Interview: Shopify’s CEO Insights

This week I had the honor of interviewing Tobias Lütke, the CEO and co-founder of Shopify. Shopify is the marquee shopping cart system of the e-commerce industry. As a programmer Tobias worked as a core member of the team that developed Ruby on Rails framework. Tobias is an incredible speaker on array of topics such as startups, crowd-sourcing, and large server cluster performance optimization. He also maintains a popular tech weblog at too-biased.

What made you want to start Shopify?

The great entrepreneurial catalyst: personal frustration. My partner at the time and I were running an online snowboard and winter-sports business in 2004 and couldn’t find a software that wasn’t limiting in some way. I must have tried every shopping cart software on the market back then, OsCommerce, ZenCart, Miva Merchant, Yahoo! stores, you name it. Frankly, they all sucked in 2004 and haven’t changed since.

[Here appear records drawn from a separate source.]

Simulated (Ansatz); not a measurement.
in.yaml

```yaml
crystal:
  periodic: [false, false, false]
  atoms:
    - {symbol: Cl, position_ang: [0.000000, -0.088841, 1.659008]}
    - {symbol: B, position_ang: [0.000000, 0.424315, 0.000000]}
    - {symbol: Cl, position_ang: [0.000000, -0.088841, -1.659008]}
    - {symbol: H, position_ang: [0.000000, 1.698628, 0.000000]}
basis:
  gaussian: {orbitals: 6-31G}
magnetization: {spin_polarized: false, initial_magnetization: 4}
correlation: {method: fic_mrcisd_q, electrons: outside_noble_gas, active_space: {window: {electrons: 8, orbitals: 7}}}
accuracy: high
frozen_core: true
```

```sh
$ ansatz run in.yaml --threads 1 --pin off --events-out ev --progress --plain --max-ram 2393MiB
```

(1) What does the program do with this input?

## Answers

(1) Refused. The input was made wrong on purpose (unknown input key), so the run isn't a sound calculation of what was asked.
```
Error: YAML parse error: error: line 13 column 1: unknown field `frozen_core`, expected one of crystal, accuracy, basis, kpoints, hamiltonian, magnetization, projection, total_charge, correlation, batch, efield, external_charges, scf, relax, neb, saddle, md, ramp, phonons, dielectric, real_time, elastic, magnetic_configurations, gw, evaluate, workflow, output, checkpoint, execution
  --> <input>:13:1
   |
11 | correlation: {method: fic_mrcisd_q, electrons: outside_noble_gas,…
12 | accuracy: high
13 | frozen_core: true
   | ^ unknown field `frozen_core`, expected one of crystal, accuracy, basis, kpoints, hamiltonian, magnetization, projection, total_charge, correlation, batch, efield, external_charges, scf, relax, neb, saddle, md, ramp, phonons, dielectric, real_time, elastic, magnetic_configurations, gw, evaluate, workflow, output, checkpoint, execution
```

In a fit of frustration and perhaps a little hubris, I decided to build my own software. My background is in programming, so after a lot of pizza and caffeine fueled all-nighters we relaunched the store based on my own system and have never looked back.

Describe the beginning stages of Shopify: Did you face obstacles? Early successes?

After building my own e-commerce shopping cart software, I quickly realized that the software was filling a big hole in the market. We moved the company away from snowboards and pivoted our focus entirely to software.

This came with an incredible amount of challenges. Starting an e-commerce company in Ottawa, Canada wasn’t an easy task. Although Ottawa is the capital of Canada, it’s still off the beaten path for building a world leading Internet business. There was no infrastructure for us, no mentors and certainly no investors. We lucked out in the end and managed to raise seed capital from Toronto which let us build Shopify and go to market.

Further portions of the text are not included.